A strong dollar makes imports attractive.
What we know as Au probably is only symbolic of whatever substances in the heavenly realms might be. We live in a decaying world. Even atoms of Au as we know them would decay given sufficient trillions of years.
Yes! And there's the rub.
A strong dollar makes foreign goods relatively cheap. And a weak dollar caused by monetary inflation eventually causes domestic prices to rise . . . also making foreign goods relatively cheap.
The only solution is a stable dollar, one that isn't fiddled around with constantly by the Fed. Its foreign exchange value would certainly fluctuate, but the domestic economy would stabilize and strengthen.
You’re lapsing into incoherence.
Inflation is what causes the dollar to drop in the first place.
Inflation causes price and wage increases.
Price and wage increases make cheaper foreign goods more attractive.
Price and wage increases wipe out any benefits to exports from a lower dollar by increasing production costs.
Didn't mean to go over your head.
You are quite incoherent about how such a situation miraculously causes imports to undercut local items. The same weakening dollar chases after both.
I've told you -- three times now? -- that when local prices rise due to inflation, but, say, Germany's prices remain relatively stable, then Germany will have the price advantage. And all trade takes place because of price differences.

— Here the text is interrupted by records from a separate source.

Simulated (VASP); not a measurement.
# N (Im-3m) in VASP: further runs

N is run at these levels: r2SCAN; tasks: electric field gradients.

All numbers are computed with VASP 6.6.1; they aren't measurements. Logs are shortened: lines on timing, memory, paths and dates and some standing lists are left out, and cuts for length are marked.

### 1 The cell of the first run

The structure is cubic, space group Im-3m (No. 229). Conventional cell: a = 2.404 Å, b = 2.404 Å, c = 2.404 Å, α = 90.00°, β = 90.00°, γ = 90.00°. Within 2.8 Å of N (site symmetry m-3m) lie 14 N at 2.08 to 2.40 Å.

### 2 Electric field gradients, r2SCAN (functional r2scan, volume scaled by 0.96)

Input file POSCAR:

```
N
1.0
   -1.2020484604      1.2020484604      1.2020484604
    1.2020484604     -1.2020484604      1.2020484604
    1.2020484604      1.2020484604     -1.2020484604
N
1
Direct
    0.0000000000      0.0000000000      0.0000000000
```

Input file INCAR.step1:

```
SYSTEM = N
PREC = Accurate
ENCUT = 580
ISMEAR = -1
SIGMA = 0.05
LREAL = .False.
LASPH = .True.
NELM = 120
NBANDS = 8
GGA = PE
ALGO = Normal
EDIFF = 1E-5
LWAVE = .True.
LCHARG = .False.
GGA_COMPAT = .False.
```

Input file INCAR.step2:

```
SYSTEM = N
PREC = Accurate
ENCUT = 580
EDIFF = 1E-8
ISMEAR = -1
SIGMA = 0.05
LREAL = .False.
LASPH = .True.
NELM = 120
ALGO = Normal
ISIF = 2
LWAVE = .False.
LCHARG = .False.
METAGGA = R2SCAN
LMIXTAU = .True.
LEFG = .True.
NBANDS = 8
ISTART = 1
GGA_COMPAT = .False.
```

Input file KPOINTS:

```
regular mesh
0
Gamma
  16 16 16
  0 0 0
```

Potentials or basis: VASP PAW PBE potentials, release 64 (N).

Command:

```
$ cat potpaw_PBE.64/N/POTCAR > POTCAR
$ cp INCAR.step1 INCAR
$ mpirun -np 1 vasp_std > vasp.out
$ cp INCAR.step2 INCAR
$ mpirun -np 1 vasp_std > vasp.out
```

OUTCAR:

There is nothing miraculous about it. Monetary inflation causes trade deficits. It's very easy to understand. When the prices in one country rise above those in another, the latter benefits.
For some reason, you are trying not to understand a very simple point.
The same weakening dollar is looking at German goods and local goods. How that is supposed to equate to an effective price reduction for German goods is voodoo mathematics. Period.
Ah. "Voodoo" mathematics. You learned your economics from George Bush, Sr. That explains your difficulty in understanding common sense.
I understand how you have it just backwards.
You are acting as though the dollar were the stable thing, and somehow tied buddy-buddy to Germany, whereas those asinine local producers are just asking more and more in some sort of unshakable union.
NO! It is the dollar that is getting weaker. If the local items were priced in weights of gold, their prices would probably be staying about the same.
No. I've been saying over and over that the dollar is dropping because the Fed is inflating it.
It is the dollar that is getting weaker. If the local items were priced in weights of gold, their prices would probably be staying about the same.
Of course, they would.
On that happy note of agreement, I bid you good morning.
The way you are acting is the only way you could come up with the notion that this inflation (cheaper dollars being more of them around) causes German imports to be cheaper in dollars. No they won’t be cheaper in dollars. Germany wants its gold. Now it will be cheaper to Germany to buy US things, in some measure (since prices lag the inflation by a certain amount).
What this article is, is an attempt by Forbes to rationalize retail pump prices for gasoline, and they're not even using any standard measure of inflation to do it, since that metric does not support it, and neither does exchange rates.
But, off to the races we go. Gas jumped because Iran is rattling sabres and because refinery capacity is lacking, nothing else. The price per barrel for crude is nowhere near the level of summer, 2008, but retail is equal to it and still climbing.